Stephen S. Pawlowski is Intel’s Senior Fellow and Chief Technology Officer for the Datacenter & Connected Systems Group (DCSG) and General Manager for the Architecture Group & DCSG Pathfinding. On June 18, Steve will be keynoting at the International Supercomputing Conference (ISC’13) and the topic of his talk is Moore’ Law. Here’s a Q&A session between Steve and ISC.
1.In his book, Physics of the Future, Michio Kaku says that Moore’s Law is nearing its end. Many in the high-performance computing community also share this belief; they are saying that after 2013 transistor counts and densities will double only every three years. Will Intel prove the skeptics wrong?
I expect that we will. The pace of innovation in the electronics industry is accelerating actually. The demand for smaller, lower power devices with new capabilities is not just being driven by the PC industry anymore, but is strongly being driven by the consumer electronics industry as well. When we look at the exascale space and the big data analytics space, the demand continues to be very strong. Intel continues to drive process innovation to meet those demands. It’s a law of economics really… that supply and demand are closely related… were motivated to serve the exploding global marketplace…and we will.
2. Chip design in the past was mostly focused on the aspect of performance increase. This appears to be changing. Do you agree that energy efficiency, that is performance per watt, is now the predominant design criteria?

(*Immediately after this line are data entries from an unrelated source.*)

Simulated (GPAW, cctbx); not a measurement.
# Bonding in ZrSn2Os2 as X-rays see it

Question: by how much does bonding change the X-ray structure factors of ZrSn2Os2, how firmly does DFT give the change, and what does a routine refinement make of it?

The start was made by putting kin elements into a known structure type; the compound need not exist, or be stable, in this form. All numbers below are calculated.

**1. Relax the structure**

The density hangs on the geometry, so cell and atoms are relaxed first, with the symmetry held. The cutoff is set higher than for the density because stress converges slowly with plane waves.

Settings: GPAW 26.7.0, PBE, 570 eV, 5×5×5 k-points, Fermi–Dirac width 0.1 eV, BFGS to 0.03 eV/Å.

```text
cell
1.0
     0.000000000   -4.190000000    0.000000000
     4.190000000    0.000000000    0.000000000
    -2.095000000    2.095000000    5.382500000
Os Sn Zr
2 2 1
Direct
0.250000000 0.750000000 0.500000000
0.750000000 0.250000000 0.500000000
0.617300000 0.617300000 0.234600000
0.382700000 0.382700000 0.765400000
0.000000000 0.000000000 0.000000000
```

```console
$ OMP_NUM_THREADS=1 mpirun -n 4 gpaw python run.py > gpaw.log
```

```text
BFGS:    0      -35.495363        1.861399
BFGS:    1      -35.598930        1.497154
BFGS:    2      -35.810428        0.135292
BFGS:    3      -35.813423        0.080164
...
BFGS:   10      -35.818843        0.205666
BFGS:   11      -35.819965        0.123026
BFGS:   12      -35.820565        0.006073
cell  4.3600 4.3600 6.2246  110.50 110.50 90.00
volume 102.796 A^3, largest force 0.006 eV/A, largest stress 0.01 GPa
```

I disagree that design for performance per watt is new. Intel has been focusing on energy efficiency in semiconductors for 20 years. What has changed is the explosion in the ways computing reach the consumer. We have been squeezing more performance per watt into our processors not only because of data center power limits, but also to increase performance and battery life of our notebook and mobile products.
3. For HPC systems, it’s essential to have more and more cores on a chip, but memory access isn’t keeping pace with the additional cores. How do you view this memory bandwidth bottleneck?
It’s a very important area of innovation. Workloads require balanced system performance, performance density, memory bandwidth, IO bandwidth, storage systems. It’s important to realize though that effective memory bandwidth is heavily impacted by processor architecture. How a processor accesses memory and the use of its cache impact the memory bandwidth an application truly requires. This is where some of the solutions to the problem will lie. The other area to look into is the speed and density of memory interconnects. There are some amazing technologies coming that address this area. It’s not a simple spec that drives real workload performance.
4. Many core systems with millions (or more) of cores pose a significant challenge to programmers. What is Intel doing to make life easier for the programmer who need to develop applications for these extreme-scale systems?
Intel is constantly working on improving programmer productivity. Bringing this complexity down to manageable levels is not only a key area of value for us…but also a key area of research.
5. Will the old and “successful” vector unit of former supercomputer systems experience a renaissance?
I really doubt it. Most HPC data centers have a wide range of workloads with a wide range of requirements. Few people run “just one thing” any more… Intel is proving that a standard architecture with long term continuity can efficiently serve a wide range of workloads… That’s the key learning from Intel Many Core work.
6. On a more personal note, you’ve worked for Intel most of your professional career. What has encouraged you to remain with the company for 31 years?
I don’t know if my wife could tolerate me being around the house… Seriously, this is a company of innovation and impact and there are very FEW with Intel’s scale. I’m fortunate that I get to work here, and I come to work and I learn something new every day. A new idea here can change the world relatively quickly. In addition, I also get to interact with some of the best and brightest that our industry and universities have to offer. There is a culture of growth and vision, and it deeply respects the human factor as well. I come to work each day because I do love it.
7. What are the biggest changes you have experienced at Intel since you joined in 1982?
The biggest change? How Moore’s Law and Intel’s focus on driving down the cost and increasing the density and performance of our process technology has profoundly changed all of our lives. For Example:
1. The bill of materials, not the price, for just the electronics components of my first PC design, a 25 MHz 80386 based machine was almost $2000, and its performance pales in significance to a cell phone today.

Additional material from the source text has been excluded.